Format: Paperback
Language: English
ISBN: 9789350095744
Publisher: Hachette India
Pages: 500
Price: INR 399
It is hard not to like a book like Raghu Srinivasan’s debut novel ‘The Avatari’. For once, the thriller genre of Indian literature finally has something to show for – something that can be hailed as world-class when it comes to writing, having been disappointed before by the works of Ashwin Sanghi, Amish Tripathi & the like. A book that doesn’t read like a rough first draft fast-tracked into publication and full of the usual suspects – hackneyed clichés and bad dialogue.
Mostly set in 1986, the story opens with the murder of a Buddhist lama in a monastery. We are then transported to Yorkshire, England where an Oriental messenger immolates himself while on his way to deliver a letter to retired British Army officer Henry Ashton. Urged on by his friend and companion Durga Bahadur, a retired Gurkha sergeant, Ashton decides to honour a promise he made years ago and respond to the pleas of a Laotian monastery to prevent the hidden treasure of the mythical kingdom of Shambala from falling into the wrong hands. This hidden treasure is believed to contain the knowledge of the Kaalchakras – the ancient wisdom that humanity would require to resurrect itself from inevitable apocalyptic times.
Assisted by Susan Hamilton, a mathematician from Oxford and Peter Radigan, a young American mercenary on the CIA’s most-wanted list, they set out on a trail left by the great Mongol emperor Kublai Khan, traversing through the inhospitable terrains of the Hindu Kush, Karakoram and Ladakh at the height of the Afghan War. But they are not alone – monitoring their movements are a powerful adversary with unlimited resources, who would stop at nothing to get their hands on this secret.
Despite getting a mention at the start of this review, it seems inevitable that the focus returns to the most glowing positive of this book – the writing itself. While Aroon Raman (of ‘The Shadow Thrones’ and ‘The Treasure of Kafur’ fame) and Neeraj Pandey (author of ‘Ghalib Danger’) have done a fairly good job in this respect, Srinivasan raises the bar a notch above. ‘The Avatari’ boasts a huge cast of characters and Srinivasan tries to do justice to all of them and succeeds to a reasonable extent.
One point to be noted here is that none of the protagonists or the antagonists are Indian, which is quite uncommon and the fact that the colloquialisms do not seem out of place at any point is praiseworthy. The setting of the tale in the mid-1980s (albeit with the use of occasional flashbacks) also makes the whole thing much more believable.

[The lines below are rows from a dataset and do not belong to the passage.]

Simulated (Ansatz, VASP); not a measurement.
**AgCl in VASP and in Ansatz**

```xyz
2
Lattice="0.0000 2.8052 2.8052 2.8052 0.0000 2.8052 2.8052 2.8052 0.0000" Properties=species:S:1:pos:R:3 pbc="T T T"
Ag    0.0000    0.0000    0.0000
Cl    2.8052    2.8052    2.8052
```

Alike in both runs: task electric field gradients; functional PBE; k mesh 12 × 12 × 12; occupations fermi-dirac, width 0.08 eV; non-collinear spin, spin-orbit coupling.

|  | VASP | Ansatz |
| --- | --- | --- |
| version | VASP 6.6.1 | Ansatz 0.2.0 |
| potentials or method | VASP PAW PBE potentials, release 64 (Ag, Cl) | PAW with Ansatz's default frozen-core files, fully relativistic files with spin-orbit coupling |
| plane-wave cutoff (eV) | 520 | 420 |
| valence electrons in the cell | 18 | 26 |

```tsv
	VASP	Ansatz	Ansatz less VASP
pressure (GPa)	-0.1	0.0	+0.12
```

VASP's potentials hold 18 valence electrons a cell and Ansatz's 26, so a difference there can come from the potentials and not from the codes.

The only aspect where the plot falters a bit is its thrill quotient. The story moves at an even pace throughout and something is always happening, but the moments of action – very good when they happen, like most of the book – are too few and far between for a novel that is around 500 pages long. While no part in the narrative seems as if the writer could’ve done without, the amount of thrills on offer would’ve worked better for a more compact book.
Nevertheless, Raghu Srinivasan’s ‘The Avatari’ counts among one of the better debut novels by an Indian writer in recent years and so readers of the genre should definitely not give it a miss. Recommended.